WASHINGTON - Hours after winning a Nobel Peace Prize, President Barack Obama assembled his war council in the White House basement to discuss the 8-year-old Afghanistan conflict that military commanders are pressing him to escalate.
The president and his top national security advisers huddled in the Situation Room to hear top military officials make their case for tens of thousands of additional troops to target al-Qaida. The session marked the first time Obama has questioned his inner circle specifically about troop levels needed to right a war that has languished in progress and popularity.
"I still think we're probably several weeks away," White House spokesman Robert Gibbs told reporters before the meeting began. "I think the president feels like the discussions are going well."
Obama has told top advisers he wants to identify objectives before committing troops or military assets to achieve them. Even his closest advisers say they have no idea where Obama is leaning on a war he inherited but now must execute.
Friday's session was the fourth of at least five with Obama and more than a dozen key administration officials, including top diplomats and military brass.
Those talks have sharpened the mission's focus to fighting al-Qaida above all other goals and downgraded the emphasis on defeating the Taliban, a senior administration official who participated in the discussions said Thursday. The official was authorized to talk to The Associated Press but not to be identified, because the discussions were private.
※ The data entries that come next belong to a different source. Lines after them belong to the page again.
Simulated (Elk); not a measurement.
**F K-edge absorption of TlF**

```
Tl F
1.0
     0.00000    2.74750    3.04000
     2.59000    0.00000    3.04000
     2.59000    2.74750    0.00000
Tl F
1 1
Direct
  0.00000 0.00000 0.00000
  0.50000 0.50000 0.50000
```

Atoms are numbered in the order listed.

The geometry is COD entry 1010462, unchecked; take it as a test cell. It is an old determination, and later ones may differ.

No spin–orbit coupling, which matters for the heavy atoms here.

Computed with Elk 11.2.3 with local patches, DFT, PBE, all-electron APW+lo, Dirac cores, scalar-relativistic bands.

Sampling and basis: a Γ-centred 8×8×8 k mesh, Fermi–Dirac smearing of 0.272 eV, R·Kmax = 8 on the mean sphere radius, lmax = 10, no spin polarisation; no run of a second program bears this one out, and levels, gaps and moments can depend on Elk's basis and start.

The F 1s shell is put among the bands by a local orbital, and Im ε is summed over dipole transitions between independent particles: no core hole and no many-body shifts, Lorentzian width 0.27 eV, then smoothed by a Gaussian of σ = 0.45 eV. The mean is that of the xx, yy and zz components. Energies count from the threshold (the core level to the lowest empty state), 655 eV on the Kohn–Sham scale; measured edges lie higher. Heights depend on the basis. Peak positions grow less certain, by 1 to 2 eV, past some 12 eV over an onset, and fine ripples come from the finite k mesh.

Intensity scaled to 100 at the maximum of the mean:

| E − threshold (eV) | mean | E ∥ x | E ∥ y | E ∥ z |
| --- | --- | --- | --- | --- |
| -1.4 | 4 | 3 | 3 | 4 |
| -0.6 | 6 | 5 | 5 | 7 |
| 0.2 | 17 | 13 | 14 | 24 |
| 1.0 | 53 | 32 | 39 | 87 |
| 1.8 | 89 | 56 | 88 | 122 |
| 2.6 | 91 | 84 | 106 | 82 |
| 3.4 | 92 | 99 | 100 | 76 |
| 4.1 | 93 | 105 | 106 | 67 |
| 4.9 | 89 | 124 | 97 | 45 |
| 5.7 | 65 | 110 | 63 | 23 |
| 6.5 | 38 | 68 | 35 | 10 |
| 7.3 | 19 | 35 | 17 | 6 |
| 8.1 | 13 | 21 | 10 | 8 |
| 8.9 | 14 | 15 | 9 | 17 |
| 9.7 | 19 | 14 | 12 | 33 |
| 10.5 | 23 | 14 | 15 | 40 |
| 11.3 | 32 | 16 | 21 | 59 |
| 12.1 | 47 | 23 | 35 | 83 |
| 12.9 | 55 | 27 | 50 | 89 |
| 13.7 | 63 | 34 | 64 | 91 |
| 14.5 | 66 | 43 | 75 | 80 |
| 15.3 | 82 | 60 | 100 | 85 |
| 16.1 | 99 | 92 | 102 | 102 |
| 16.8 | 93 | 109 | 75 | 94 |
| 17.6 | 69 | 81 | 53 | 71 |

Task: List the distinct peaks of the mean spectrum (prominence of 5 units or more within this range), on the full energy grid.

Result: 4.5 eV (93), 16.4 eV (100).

Under the evolving strategy, the official said, the U.S. would fight only to keep the Taliban from retaking control of Afghanistan's central government - something it is now far from being capable of - and from turning the country back into the sanctuary for al-Qaida that it was before the 2001 invasion ousted the regime.
The official said Obama will determine how many more U.S. troops to deploy to Afghanistan based only on keeping al-Qaida at bay.
Gen. Stanley McChrystal, the U.S. commander in Afghanistan, is believed to have presented Obama with a range of options, from adding as few as 10,000 troops to as many as 40,000. It's an unpopular position among some of Obama's fellow Democrats and even among some of the officials he has summoned to the secure conference room.
Obama's renewed focus on defeating al-Qaida - the same objective he outlined when he first announced a new Afghanistan strategy in March - has many implications for the debate over a war that the public is souring on. According to a new Associated Press-GfK poll, public support for the war has dropped to 40 percent from 44 percent in July.
National security adviser James Jones has said that according to maximum estimates, al-Qaida has fewer than 100 fighters operating in Afghanistan without any bases or ability to launch attacks on the West. Instead, the U.S. fight in Afghanistan is against the Taliban, now increasingly defined by the Obama team as distinct from al-Qaida. While still dangerous, the Taliban are seen as indigenous with almost entirely local and territorial aims and far less of a threat to the U.S.
A focus on al-Qaida is the driving force behind an approach being advocated by Vice President Joe Biden as an alternative to the McChrystal recommendation for a fuller counterinsurgency effort inside Afghanistan.
Biden has argued for keeping the American force there around the 68,000 already authorized, which includes the 21,000 extra troops Obama ordered earlier this year. The vice president proposes significantly increasing the use of unmanned Predator drones and special forces for the kind of surgical anti-terrorist strikes that have been successful in Pakistan and Somalia.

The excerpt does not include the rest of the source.